I've used some that was 2 years old and it was fine. However I think you should contact them through their website and hear it straight from the horse's mouth

concretemasonry 10-30-2007 09:04 PM

Quikrete Shelf Life
It depends on how old it was when you bought it and how you and the others ahead of you stored and handled it.

Material Tester 10-30-2007 11:16 PM

As long as the material is still loose or will become loose with a little shaking Quikrete is a cement based product and cement really doesn't have a limit on shelf life as long as it hasn't been exposed to excess moisture or water.

randa 01-15-2008 08:41 PM

hi guys,

I hope not to be asking too goofy of a question here, but here goes:

my question has to do with the reliability (sturdiness) of the quikrete mortar bags

I know this sounds pretty wacky, so let me explain

we have 25 80# bags of quikrete mortar mix left over from a block wall project from a few years back (my dad passed away two years ago, he built the wall maybe a year or two before)

living in the southwest where there's not much inclement weather, we have it stacked on pallets, against the stucco house wall, on a back patio that is fully covered by a roof

it's been there a while, as I say, and we have offered it as a freebie to a church group, who say they want it, but have been slow about coming to collect it; in the meantime, the first layer of paper on the bags has started to split and peel back (probably from the strong sun here) but the interior bags, with one exception, seem okay

this is a very dry climate (high desert), tends to be windy seasonally

are we facing a probable/possible mess here? how likely is it that the bags will split and spill massively when they are collected and loaded onto a truck?

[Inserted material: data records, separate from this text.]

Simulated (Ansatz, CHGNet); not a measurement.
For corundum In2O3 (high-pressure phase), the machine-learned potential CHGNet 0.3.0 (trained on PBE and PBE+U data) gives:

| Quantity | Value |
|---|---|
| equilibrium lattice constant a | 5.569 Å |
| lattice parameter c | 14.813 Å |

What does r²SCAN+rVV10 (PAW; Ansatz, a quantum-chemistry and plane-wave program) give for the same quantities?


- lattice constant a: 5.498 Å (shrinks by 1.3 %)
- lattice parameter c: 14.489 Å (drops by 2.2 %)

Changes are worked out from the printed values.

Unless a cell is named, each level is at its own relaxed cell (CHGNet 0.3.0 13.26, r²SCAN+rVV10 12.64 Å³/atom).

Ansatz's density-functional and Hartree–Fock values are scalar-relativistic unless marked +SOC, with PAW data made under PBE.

what precautions should we/could we take?

is the mortar mix still good?

do I really need to call the quikrete folks?

thanks, I really do appreciate the help,


oh yeah, and : craftsmen rule!

Tscarborough 01-15-2008 08:52 PM

Cementious products absorb moisture from the air through the paper bag. While they may not feel hard in the bag (or may also feel hard and be good from being packed), if it is more than a year old, it may not reach full design strength. Mortar mix is usually packaged with a plastic liner, but regular concrete mix is not, so the mortar mix has a longer life expectancy.

The essential question is:

Is it worth the small amount of money to risk doing the work and having it fail and having to redo it?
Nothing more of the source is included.